Functions and Control Flow

Functions and Control Flow#

Here are the key constructs for defining functions and using control flow in Julia:

Functions#

Functions are defined in a very straightforward way using the function ... end syntax:

function mymult(a, b)
    a * b
end

mymult (generic function with 1 method)

mymult(3, 7)

mymult(6+3im, -9-7im)

-33 - 69im

mymult("gold", "leader")

"goldleader"

Notice our function is working for any types (we used Int64, Complex and String) - this stays fast in Julia because of multiple dispatch that we discuss later.

Function Documentation#

A string directly before a function definition is interpreted by Julia as “documentation” for the function. The ? symbol turns the REPL into help mode. ?foo will display the doc strings for the given function, amongst other things (? also provides help for expressions and other constructs). All of the Julia standard library functions have docstrings. To return from the REPL help mode, press backspace.

"""
    adder(a, b)

This function adds `a` and `b`
"""
function adder(a, b)
    a+b
end

adder

?adder

search:

adder addenv readdir rad2deg stderr Base.Order

adder(a, b)

This function adds a and b

Compact Function Definition#

If we can write a function on one line then Julia allows us to not bother with function ... end:

mypow(a, b) = a^b

mypow (generic function with 1 method)

mypow(2, 8)

mypow("old ", 4)

"old old old old "

Anonymous Functions (lambdas)#

Anonymous functions in Julia are written using ->, like this:

x -> x>2

#1 (generic function with 1 method)

Which is not too useful like that, but comes into its own when used with higher-order functions like map:

map(x -> x>2, 1:5)

5-element Vector{Bool}:
 0
 0
 1
 1
 1

if then else#

Conditional execution is very easily achieved with an if block in Julia:

function gtlteq(a, b)
    if a > b
        println("$a is greater than $b")
    elseif a < b
        println("$a is less than $b")
    elseif a == b
        println("$a is equal to $b")
    else
        println("I have no idea about $a and $(b)!")
    end
end

gtlteq (generic function with 1 method)

gtlteq(2.3, -9)

2.3 is greater than -9

gtlteq("apples", "oranges")

apples is less than oranges

Bonus question: Can you think of inputs to gtlteq that result in the else-branch?

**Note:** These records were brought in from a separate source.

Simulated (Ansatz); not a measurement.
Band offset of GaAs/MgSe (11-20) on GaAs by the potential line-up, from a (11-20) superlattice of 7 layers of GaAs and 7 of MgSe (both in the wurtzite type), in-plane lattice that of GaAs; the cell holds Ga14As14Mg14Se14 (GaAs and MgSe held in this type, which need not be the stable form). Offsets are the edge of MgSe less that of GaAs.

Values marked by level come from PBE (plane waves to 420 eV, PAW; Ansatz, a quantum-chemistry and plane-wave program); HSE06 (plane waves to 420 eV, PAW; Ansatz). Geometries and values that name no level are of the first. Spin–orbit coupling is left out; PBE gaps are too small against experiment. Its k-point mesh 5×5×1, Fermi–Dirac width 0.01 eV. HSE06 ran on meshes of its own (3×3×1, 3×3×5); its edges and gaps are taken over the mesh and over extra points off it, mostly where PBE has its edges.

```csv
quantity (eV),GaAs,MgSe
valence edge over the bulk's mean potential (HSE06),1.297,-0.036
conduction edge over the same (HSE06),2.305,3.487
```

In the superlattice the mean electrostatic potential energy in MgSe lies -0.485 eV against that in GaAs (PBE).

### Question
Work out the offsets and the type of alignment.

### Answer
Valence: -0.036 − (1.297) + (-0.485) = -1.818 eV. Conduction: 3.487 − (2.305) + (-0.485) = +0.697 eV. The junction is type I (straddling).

Short Circuit and Ternary Operators#

Short Circuit#

The operators && and || can be used for conditional execution.

a && b - evaluate b only if a (i.e., a is true)
a || b - evaluate b only if !a (i.e., a is false)

true && "it's true"

"it's true"

false || "it's false"

"it's false"

false && "it's true"

false

Ternary#

A special type of “quick” conditional is the ternary operator, familiar from C:

2 > 4 ? "it's bigger" : "it's smaller"

"it's smaller"

The syntax is a ? b : c meaning if a, evaluate b, else evaluate c.

Since every if ... else ... end expression in julia can also return things, ternary operators are semantically equivalent to if/else.

Loops#

`For` loops#

For loops are always over an iterator in Julia, allowing a loop over any object that has a beginning and an end:

for number in 1:4
    println("I am at number $number")
end

I am at number 1
I am at number 2
I am at number 3
I am at number 4

enumerate and zip also exist:

for (index, string) in enumerate(["I", "think", "therefore", "I", "am"])
    println("Word $index is $string")
end

Word 1 is I
Word 2 is think
Word 3 is therefore
Word 4 is I
Word 5 is am

for (hip, hop, hup) ∈ zip(1:3, 10:12, ["yes", "no", "maybe"])
    println("The $hip and $hop say $hup")
end

The 1 and 10 say yes
The 2 and 11 say no
The 3 and 12 say maybe

Note that Julia is happy with for z in ... and for z ∈ ... (type \in to get a ∈; note that = can be used, so you might see this, but it is frowned upon!)

for will also naturally form the outer product of a comma-separated set of iterators provided to them, without the need for “nesting” of loops. (This also applies to the for in comprehensions, so you can easily make multi-dimensional arrays with a chain of iterators if you want all the combinations that result as elements.)

for i in 1:3, j in 1:4  #like for i=1:3 ; for j=1:4 ...
    println("The product of $i and $j is $(i*j)")
end

The product of 1 and 1 is 1
The product of 1 and 2 is 2
The product of 1 and 3 is 3
The product of 1 and 4 is 4
The product of 2 and 1 is 2
The product of 2 and 2 is 4
The product of 2 and 3 is 6
The product of 2 and 4 is 8
The product of 3 and 1 is 3
The product of 3 and 2 is 6
The product of 3 and 3 is 9
The product of 3 and 4 is 12

`while` loops#

By now it is going to be no surprise to you how Julia constructs a while loop:

countdown = 10
while countdown > 0
    println(countdown, "...")
    countdown -= 1
end
println("blast off!")

10...

..
..
..
..
..
..
..
..
..
blast off!

Note that a do-while loop does not exist.